ONHOMETHEATER.COM"Features" Archives

July 15, 2003

 

Doing the Numbers: Ads Are Minuses

If you read most home-theater writers, you'd never guess that their, ummm, video display devices actually had TV tuners. Well, maybe they watch a little HDTV, but only because their editors make them, not because they like it.

Me, I like TV -- it's just the programming that gives me pause.

Don't worry, this isn't another finger-wagging shriek of outrage about the state of TV programming today. I reckon television content follows Sturgeon's Law just like everything else does, which is to say that 90% of it is crud (and yes, he said crud, not the commonly misquoted crap). Heck, some of the stuff I like probably dwells within that 90% majority.

What I'm interested in today is the stuff that nobody likes to watch: the commercials.

Kenneth Bromfield summarized them well: "From any cross-section of ads, the general advertiser's attitude would seem to be: if you are a lousy, smelly, idle, underprivileged and oversexed status-seeking neurotic moron, give me your money."

Like 'em or not, we've got to have 'em, right? After all, aren't they what pays for the programming? Without a doubt, they do pay the freight on those programs we like to watch -- and all the other ones as well. The question is, do they work?

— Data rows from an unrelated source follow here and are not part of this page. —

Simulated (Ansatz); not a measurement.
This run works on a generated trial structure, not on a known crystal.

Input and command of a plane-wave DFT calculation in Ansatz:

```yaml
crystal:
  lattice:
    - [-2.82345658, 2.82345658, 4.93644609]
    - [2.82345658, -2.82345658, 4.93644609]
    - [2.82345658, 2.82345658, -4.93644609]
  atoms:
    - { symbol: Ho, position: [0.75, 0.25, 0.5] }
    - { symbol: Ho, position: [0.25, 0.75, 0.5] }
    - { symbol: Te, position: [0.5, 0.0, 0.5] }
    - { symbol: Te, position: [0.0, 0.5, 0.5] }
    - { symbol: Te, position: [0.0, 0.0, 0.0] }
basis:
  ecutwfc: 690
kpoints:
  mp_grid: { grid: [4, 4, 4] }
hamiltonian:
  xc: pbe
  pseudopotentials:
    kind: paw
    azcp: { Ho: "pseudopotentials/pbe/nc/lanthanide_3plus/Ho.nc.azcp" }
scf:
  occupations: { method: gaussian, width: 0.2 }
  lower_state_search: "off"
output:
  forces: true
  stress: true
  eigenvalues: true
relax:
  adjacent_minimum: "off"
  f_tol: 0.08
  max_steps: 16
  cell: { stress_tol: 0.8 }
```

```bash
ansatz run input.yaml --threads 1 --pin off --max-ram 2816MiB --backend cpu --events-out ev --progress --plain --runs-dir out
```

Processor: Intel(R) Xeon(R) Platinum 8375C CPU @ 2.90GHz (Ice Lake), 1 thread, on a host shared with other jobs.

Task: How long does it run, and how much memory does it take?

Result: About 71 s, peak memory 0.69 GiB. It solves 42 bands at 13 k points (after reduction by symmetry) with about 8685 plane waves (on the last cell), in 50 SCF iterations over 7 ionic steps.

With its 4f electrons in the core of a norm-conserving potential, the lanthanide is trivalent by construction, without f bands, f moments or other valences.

Do you make your purchasing choices based on those 30-to-60-second playlets? Sometimes I do -- for example when an ad informs me about a new product that fills a need. But I'll only buy it a second time if it lives up to the ad's claims. I don't buy my batteries based on a mechanical bunny. In fact, I can never remember if the darn thing sells Duracell or Energizer, and neither can most people surveyed by polling firms.

Nor do I buy products because an ad has been repeated six or seven times per hour or has otherwise annoyed me into remembering the name of a company, which means no DiTech loans for me, or any $50 weight-loss pills, or Bowflex home gyms.

I'd wager you're no different.

I know this. You know this. So why don't TV executives? The obvious answer is that they do know it. But why should they tell the advertisers -- you know, those folks throwing money at the networks?

Interestingly enough, the people who are spilling the beans on that dirty little secret are those wonderful folks at TiVo. Despite early promises that they'd never use their nifty little device to monitor anyone's viewing habits, TiVo began doing precisely that early this summer.

TiVo's interactive service can monitor how many people tune into a show, and since the PVRs are computers, they can do it constantly and far more accurately than the Nielsen Ratings logs, which require that people fill them out by hand. TiVo's new data-collection service can also precisely measure where and when ads are watched or skipped. And that's the information that has made TV executives very uncomfortable, because it turns out that there appears to be almost an inverse relationship between how popular a show is and whether or not its ads are viewed at all.

According to Business Week Online, on April 11, 2002, ABC’s popular TV drama The Practice drew a TiVo rating of nearly 9% (8.9% of all TiVo owners watched the show live or recorded it). However, those viewers watched less than one-third of the ads that were broadcast with it. By contrast, NBC's The Weakest Link garnered a paltry rating of 0.9 (less than 1% of all TiVo owners), but those viewers watched 78% of the commercials. On CBS, 60 Minutes earned a 2.2 rating, but again, its ads proved "sticky" -- the show's viewers sat through 73% of the commercials.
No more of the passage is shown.